Can you describe your work in terms of its human effects?
Fifth in a series about your case for support
I’ve done a lot of case development. One of my favourite results came several years ago in collaboration with the leaders at Moncton Youth Residences (YIJ), in Moncton, NB. They are some of my favourite people as well. (As of June 18 this year, YIJ changed its name to Youth Impact Jeunesse, the name used for the rest of this article.)

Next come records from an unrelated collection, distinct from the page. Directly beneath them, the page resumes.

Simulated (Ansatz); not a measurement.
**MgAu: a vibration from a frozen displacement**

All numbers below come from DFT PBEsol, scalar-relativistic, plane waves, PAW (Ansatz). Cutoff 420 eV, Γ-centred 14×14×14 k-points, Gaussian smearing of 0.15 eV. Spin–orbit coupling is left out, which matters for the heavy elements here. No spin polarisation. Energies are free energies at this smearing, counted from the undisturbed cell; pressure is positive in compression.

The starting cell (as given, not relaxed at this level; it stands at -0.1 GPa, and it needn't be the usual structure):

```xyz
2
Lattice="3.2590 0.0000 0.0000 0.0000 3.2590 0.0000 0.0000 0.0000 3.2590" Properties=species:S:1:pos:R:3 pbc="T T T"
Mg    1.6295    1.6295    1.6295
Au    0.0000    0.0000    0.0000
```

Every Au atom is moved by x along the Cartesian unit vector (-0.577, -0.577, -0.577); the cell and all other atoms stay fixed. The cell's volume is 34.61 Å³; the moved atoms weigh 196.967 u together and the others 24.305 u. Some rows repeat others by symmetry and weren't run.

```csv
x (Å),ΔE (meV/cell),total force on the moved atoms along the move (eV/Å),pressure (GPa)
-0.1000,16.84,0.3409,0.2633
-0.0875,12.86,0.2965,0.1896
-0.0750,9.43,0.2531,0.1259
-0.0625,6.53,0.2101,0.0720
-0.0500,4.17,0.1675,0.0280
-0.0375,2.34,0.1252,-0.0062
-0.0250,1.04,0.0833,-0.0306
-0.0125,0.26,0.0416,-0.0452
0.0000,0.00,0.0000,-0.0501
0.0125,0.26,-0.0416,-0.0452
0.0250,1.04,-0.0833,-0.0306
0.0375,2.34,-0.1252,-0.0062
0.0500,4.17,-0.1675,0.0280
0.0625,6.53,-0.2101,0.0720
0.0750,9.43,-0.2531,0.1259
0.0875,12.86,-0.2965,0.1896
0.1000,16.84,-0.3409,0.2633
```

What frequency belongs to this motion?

The newly-mined Youth Impact Jeunesse (YIJ) describes its mission follows: Youth Impact helps young people succeed by providing support and new opportunities. And their mandate now is: The purpose of Youth Impact is to provide quality care and guidance to youth between ten and twenty-four years of age who have social, emotional, and behavioral problems. The goal is to help youth and their families change or eliminate the conditions that have acted as obstacles to their success.
Their core business was always operating small group homes, primarily for children and youth with behavioural, family or related issues. Children are there usually by family court orders.
In the late 1990s YIJ identified gaps in services and began offering various outreach programs, diversifying the mandate and moving beyond solely residential services. Today the majority of these services operate out of the Youth QUEST Central building at 199 St. George Street in Moncton, NB, a building secured and renovated by YIJ through a capital campaign, to which we consulted.
YIJ had always operated almost entirely based on funds allocated by the Province of New Brunswick. But as YIJ identified gaps in services to which they could respond, and especially when the vision for a central service site, to be shared by YIJ and other agencies, to serve at-risk youth, the need to engage the community through fundraising was clear.
So was the need for some substantial case work, which they embraced with great energy and diligence. The very insightful and experienced staff really embraced the idea of making their case. As you might expect in a multi-site, multi-service organization, then with 100+ staff (now nearly nearly 200), the case was complex and the detail was daunting.
But when the grunt work was done, we had a solid result.
That was a decade ago. No doubt now Youth Impact Jeunesse will express some of this differently. But the work they did then is still a great example of how a long and complex case gets distilled into a strong value proposition for donors.
We started by defining the problem.
WHY DOES YIJ EXIST?
(short form) because too many children and youth are at risk for losing every opportunity and hope.
YIJ exists because. . .
- too many families struggle to provide basic physical needs
- too many families have slipped below the threshold of care and nurture
- the skills of effective parenting, if never learned, cannot be used
- too many parents are living out what they learned as children
and the habits of violence and neglect are passed on from parent to child
- too many parents have been overwhelmed.
YIJ exists because. . .
the horizons of adults determines the future of children and so . . .
- too many children suffer neglect and abuse
- too many children live in fear
- too many children have no safe place
-too many youth are disconnected from family and community, and so . . .
too many children and youth are at risk for losing every opportunity and hope.
Then we moved to WHAT DOES YIJ DO?
– intervenes to stop the downward spiral in the lives of children, youth and parents
– introduces people to the ways and means for change
– invests skill, time and energy in their transition
– inspires people to press forward to a conclusion.
We also wanted one idea to summarize the effect of YIJ over time.
YIJ moves people!
Violence Self- Restraint
From there, YIJ infiltrated its web site, annual report, and major gift literature with some of these concepts and started capitalizing on the hard work they did to develop their case for support.
I’m a fan. Maybe I should put my money where my praise is. So, chequebook or online donation?